The general method used in the electrolysis of a solution is illustrated in Fig. 31. The vessel D contains the electrolyte. Two plates or rods, A and B, made of suitable material, are connected with the wires from a battery (or dynamo) and dipped into the electrolyte, as shown in the figure. These plates or rods are called electrodes. The electrode connected with the zinc plate of the battery is the negative electrode or cathode, while that connected with the carbon plate is the positive electrode or anode.

Theory of electrolytic dissociation. The facts which have just been described in connection with solutions, together with many others, have led chemists to adopt a theory of solutions called the theory of electrolytic dissociation. The main assumptions in this theory are the following.

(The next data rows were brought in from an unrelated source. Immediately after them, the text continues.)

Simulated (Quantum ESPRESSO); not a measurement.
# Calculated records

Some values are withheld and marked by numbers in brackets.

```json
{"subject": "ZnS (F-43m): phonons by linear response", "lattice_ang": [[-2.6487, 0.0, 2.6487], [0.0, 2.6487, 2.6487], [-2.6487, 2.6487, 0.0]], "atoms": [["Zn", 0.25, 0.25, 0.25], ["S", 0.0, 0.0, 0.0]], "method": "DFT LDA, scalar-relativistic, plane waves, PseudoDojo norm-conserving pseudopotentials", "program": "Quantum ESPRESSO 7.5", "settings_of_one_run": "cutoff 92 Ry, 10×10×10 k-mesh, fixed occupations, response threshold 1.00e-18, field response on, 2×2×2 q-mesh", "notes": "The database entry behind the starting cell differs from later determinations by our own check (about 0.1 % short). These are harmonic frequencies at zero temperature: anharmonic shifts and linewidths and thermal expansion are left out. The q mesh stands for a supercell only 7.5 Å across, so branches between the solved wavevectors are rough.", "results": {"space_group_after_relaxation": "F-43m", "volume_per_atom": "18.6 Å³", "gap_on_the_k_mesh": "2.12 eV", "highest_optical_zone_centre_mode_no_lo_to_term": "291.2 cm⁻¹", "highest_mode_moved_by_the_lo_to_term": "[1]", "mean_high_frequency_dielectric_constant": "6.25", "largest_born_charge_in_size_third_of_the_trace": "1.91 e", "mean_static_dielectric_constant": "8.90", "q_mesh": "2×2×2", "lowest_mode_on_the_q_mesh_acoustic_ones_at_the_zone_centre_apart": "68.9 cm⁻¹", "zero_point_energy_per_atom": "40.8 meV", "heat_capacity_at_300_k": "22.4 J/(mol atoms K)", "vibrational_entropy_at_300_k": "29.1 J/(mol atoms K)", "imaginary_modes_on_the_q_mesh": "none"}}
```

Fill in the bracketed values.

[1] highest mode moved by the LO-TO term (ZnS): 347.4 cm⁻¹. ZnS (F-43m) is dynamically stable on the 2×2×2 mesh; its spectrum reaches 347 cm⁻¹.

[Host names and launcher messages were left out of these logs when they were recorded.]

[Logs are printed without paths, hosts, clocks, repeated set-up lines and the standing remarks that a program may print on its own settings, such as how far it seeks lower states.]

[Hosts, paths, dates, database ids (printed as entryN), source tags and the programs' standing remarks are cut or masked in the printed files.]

1. Formation of ions. Many compounds when dissolved in water undergo an important change. A portion of their molecules fall apart, or dissociate, into two or more parts, called ions. Thus sodium nitrate (NaNO₃) dissociates into the ions Na and NO₃; sodium chloride, into the ions Na and Cl. These ions are free to move about in the solution independently of each other like independent molecules, and for this reason were given the name ion, which signifies a wanderer.

2. The electrical charge of ions. Each ion carries a heavy electrical charge, and in this respect differs from an atom or molecule. It is evident that the sodium in the form of an ion must differ in some important way from ordinary sodium, for sodium ions, formed from sodium nitrate, give no visible evidence of their presence in water, whereas metallic sodium at once decomposes the water. The electrical charge, therefore, greatly modifies the usual chemical properties of the element.

3. The positive charges equal the negative charges. The ions formed by the dissociation of any molecule are of two kinds. One kind is charged with positive electricity and the other with negative electricity; moreover the sum of all the positive charges is always equal to the sum of all the negative charges. The solution as a whole is therefore electrically neutral. If we represent dissociation by the usual chemical equations, with the electrical charges indicated by + and - signs following the symbols, the dissociation of sodium chloride molecules is represented thus:

NaCl --> Na⁺, Cl^-.

The positive charge on each sodium ion exactly equals the negative charge on each chlorine ion. Sodium sulphate dissociates, as shown in the equation

Na₂SO₄ --> 2Na⁺, SO₄^-.

Here the positive charge on the two sodium ions equals the double negative charge on the SO₄ ion.

4. Not all compounds dissociate. Only those compounds dissociate whose solutions form electrolytes. Thus salt dissociates when dissolved in water, the resulting solution being an electrolyte. Sugar, on the other hand, does not dissociate and its solution is not a conductor of the electric current.